I am trying to write a machine learning algorithm where I am trying to predict whether the output will be +50000 or -50000. In doing so I am making use of 11 string features using random forest classifier. But since Random Forest Classifier requires input in the form of float/numbers, I am using DictVectorizer to convert the string features to float/numbers. But for different rows in the data, the DictVectorizer creates different number of features(240-260). This is causing an error in predicting output from the model. One sample input row is:
{'detailed household summary in household': ' Spouse of householder',
 'tax filer stat': ' Joint both under 65',
 'weeks worked in year': ' 52',
 'age': '32', 
 'sex': ' Female',
 'marital status': ' Married-civilian spouse present',
 'full or part time employment stat': ' Full-time schedules',
 'detailed household and family stat': ' Spouse of householder', 
 'education': ' Bachelors degree(BA AB BS)',
 'num persons worked for employer': ' 3',
 'major occupation code': ' Adm support including clerical'}
Is there some way I can convert the input so that I can use random forest classifier to predict the output.
Edit: The code which I am using to do so is:
    X,Y=[],[]
    features=[0,4,7,9,12,15,19,22,23,30,39]
    with open("census_income_learn.csv","r") as fl:
        reader=csv.reader(fl)
        for row in reader:
            data={}
            for i in features:
                data[columnNames[i]]=str(row[i])
            X.append(data)
            Y.append(str(row[41]))
    X_train, X_validate, Y_train, Y_validateActual = train_test_split(X, Y, test_size=0.2, random_state=32)
    vec = DictVectorizer()
    X_train=vec.fit_transform(X_train).toarray()
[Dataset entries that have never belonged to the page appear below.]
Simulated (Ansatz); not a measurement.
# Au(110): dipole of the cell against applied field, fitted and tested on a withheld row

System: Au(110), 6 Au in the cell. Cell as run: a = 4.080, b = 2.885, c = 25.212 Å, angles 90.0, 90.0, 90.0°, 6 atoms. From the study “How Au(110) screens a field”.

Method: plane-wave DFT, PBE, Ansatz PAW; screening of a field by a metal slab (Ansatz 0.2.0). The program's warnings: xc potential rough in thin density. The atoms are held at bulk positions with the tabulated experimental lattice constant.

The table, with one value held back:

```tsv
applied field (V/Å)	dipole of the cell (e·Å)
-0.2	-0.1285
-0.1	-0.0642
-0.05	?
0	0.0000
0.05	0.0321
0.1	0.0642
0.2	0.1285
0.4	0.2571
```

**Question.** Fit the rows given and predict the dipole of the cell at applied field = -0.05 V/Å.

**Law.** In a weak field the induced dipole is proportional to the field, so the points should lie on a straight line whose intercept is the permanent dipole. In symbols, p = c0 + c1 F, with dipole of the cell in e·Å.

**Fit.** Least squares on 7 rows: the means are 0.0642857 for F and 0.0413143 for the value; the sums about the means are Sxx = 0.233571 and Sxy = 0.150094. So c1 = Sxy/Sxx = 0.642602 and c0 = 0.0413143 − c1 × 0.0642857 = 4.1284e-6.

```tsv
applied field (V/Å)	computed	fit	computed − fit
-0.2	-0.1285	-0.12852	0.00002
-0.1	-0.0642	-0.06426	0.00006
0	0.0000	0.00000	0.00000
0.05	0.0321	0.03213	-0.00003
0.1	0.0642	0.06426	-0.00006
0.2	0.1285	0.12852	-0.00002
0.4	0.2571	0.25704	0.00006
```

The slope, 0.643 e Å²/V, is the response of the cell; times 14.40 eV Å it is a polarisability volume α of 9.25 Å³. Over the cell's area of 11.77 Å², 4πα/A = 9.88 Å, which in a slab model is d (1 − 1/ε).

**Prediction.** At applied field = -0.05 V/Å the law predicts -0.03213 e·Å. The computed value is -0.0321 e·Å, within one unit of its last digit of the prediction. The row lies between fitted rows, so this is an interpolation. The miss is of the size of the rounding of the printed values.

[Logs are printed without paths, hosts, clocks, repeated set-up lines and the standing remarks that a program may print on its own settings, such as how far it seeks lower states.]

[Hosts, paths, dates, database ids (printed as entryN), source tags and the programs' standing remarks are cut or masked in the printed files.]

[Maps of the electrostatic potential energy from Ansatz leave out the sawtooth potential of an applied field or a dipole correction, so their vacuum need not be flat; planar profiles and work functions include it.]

    X_validate=vec.fit_transform(X_validate).toarray()
    print("data ready")
    forest = RandomForestClassifier(n_estimators = 100)
    forest = forest.fit( X_train, Y_train )
    print("model created")
    Y_predicted=forest.predict(X_validate)
    print(Y_predicted)
So here if i try to print the first elements of training set and validation set, I get 252 features in X_train[0], whereas there are 249 features in X_validate[0].